Russian officials bugged a private strategy meeting of LGBT activists recently, and used the recording as part of a public television exposé on the “threat to Russia” posed by the “homosexualists who attempt to infiltrate our country.”

Buzzfeed reports the surveillance audio, gathered in October, was revealed on public television Tuesday.

It was included as part of a broadcast called “Special Correspondent” on Russia’s relation to the LGBT community ahead of the Sochi 2014 Winter Olympic Games, which many activists have called for a boycott over due to anti-gay laws in the country.

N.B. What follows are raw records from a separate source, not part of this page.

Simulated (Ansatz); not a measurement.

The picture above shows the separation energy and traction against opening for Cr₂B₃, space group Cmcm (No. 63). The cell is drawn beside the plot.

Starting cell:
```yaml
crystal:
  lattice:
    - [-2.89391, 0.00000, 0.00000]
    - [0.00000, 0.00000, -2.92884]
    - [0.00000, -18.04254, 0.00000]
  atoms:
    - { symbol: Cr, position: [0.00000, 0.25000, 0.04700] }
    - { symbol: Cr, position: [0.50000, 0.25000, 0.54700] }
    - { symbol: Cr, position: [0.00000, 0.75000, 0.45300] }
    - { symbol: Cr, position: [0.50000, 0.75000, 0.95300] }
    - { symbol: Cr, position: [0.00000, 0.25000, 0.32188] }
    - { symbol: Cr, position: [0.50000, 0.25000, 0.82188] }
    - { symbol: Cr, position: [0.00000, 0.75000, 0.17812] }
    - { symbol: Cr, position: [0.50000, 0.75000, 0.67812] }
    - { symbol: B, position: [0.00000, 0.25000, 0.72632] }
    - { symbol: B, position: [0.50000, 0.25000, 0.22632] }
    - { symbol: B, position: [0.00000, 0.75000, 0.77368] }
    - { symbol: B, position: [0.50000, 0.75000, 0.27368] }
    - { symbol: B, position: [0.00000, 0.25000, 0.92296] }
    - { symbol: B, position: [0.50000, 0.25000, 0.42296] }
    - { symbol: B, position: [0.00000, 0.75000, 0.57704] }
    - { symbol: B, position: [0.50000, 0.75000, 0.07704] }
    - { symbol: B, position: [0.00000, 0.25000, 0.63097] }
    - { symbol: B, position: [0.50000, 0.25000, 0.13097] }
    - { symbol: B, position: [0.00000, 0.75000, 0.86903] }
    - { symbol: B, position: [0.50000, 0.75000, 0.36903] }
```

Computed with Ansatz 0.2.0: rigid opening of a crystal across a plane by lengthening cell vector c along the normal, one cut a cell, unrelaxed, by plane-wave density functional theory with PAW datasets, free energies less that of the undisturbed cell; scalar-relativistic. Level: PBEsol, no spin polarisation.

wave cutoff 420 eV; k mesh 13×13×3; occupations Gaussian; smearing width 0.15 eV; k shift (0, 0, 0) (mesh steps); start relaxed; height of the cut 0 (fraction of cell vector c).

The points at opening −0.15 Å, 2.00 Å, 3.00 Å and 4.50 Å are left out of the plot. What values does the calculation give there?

The Open Society Foundation, which was founded by financier George Soros, alongside representatives of six Russian LGBT organisations, together with the Human Rights Watch, the Human Rights Campaign, and All Out, were recorded without their knowledge during a meeting at the Holiday Inn in St Petersburg on October 12th and 13th.

The meeting was intended to plan how to respond to Russia’s crackdown on gay rights ahead of the Olympics.

However, as shown in the broadcast footage, Special Correspondent portrayed the recording as “a for-reasons-unclear, closed-to-the-public conference funded by the Soros Foundation [organised because] foreigners were afraid the LGBT-isation of Russia is going too slowly.”

In the featured audio, one voice talked about campaigns that could be organised by Pride House International, which was banned from sponsoring its own space in the Olympic Village due to Russia’s “gay propaganda” legislation, signed into law in June.

Another voice, thought to be Igor Kochetkov of the Russian LGBT network, thanked “all Western organisations and everybody who has supported us and plugged into our campaign over the past year.”

He also added that he was frustrated with Olympic sponsors who remained silent over Russia’s crackdown on its gay community.

He said: “There’s one very large sponsor, an automobile company, that absolutely refuses to talk about homosexuality.

“And they say that even if there will be some support from on top — not even financial help, just moral support — they won’t have anything to do with it because they’re very worried if could negatively impact sales. The same goes for the other sponsors.”

Special Correspondent’s host depicted these words as an example of an “excessively radical, aggressive propaganda” that is dragging Russia into “a war” with the West.

Political analyst Alexei Mukhin, who appeared during the broadcast, agreed and said it would be good if “the traditional part of society and the LGBT community learn to live together.”

He added that the only other possible scenario is “a gay revolution, in which Western society will openly interfere in Russia’s internal affairs.”

The program’s correspondent, Alexander Buzaladze, also warned: “The attack on Russia is already in full-swing.”

He added that “massive LGBT propaganda” could be used to enforce same-sex marriage and other gay rights in the country.

Maxim Anmeghichean, program officer with the Open Society Foundation’s LGBTI Rights Initiative, told Buzzfeed: “The goal of that meeting was to try to connect the Russians to what was happening globally. There was so much to respond to, and there were [just] a couple organizations that are tiny.”

Minky Worden, Director of Global Initiatives at the Human Rights Watch, also said: “Russia should get a gold metal in Olympic spying.”

She added: “At a time when Russia ought to be unfurling the red carpet to the international community, it is instead increasingly operating with a Soviet approach.

“This is blatant targeting of gay activists for Soviet-like surveillance, and then using material selectively to stoke an anti-gay campaign broadcast to millions across Russia.

“It really ought to make the IOC and the Olympic sponsors — plus Olympic athletes and other governments — profoundly nervous because it gives the lie to the so-called ‘assurances’ by the Russian Government and the IOC that the anti-gay law will not be enforced during the Olympic games.”

Thomas Bach, current President of the IOC, said earlier this month he opposed a boycott of any kind against the Sochi Olympics.

The IOC Vice President also assured in August: “We now have a written assurance from the highest authority that there will be no discrimination of any kind.”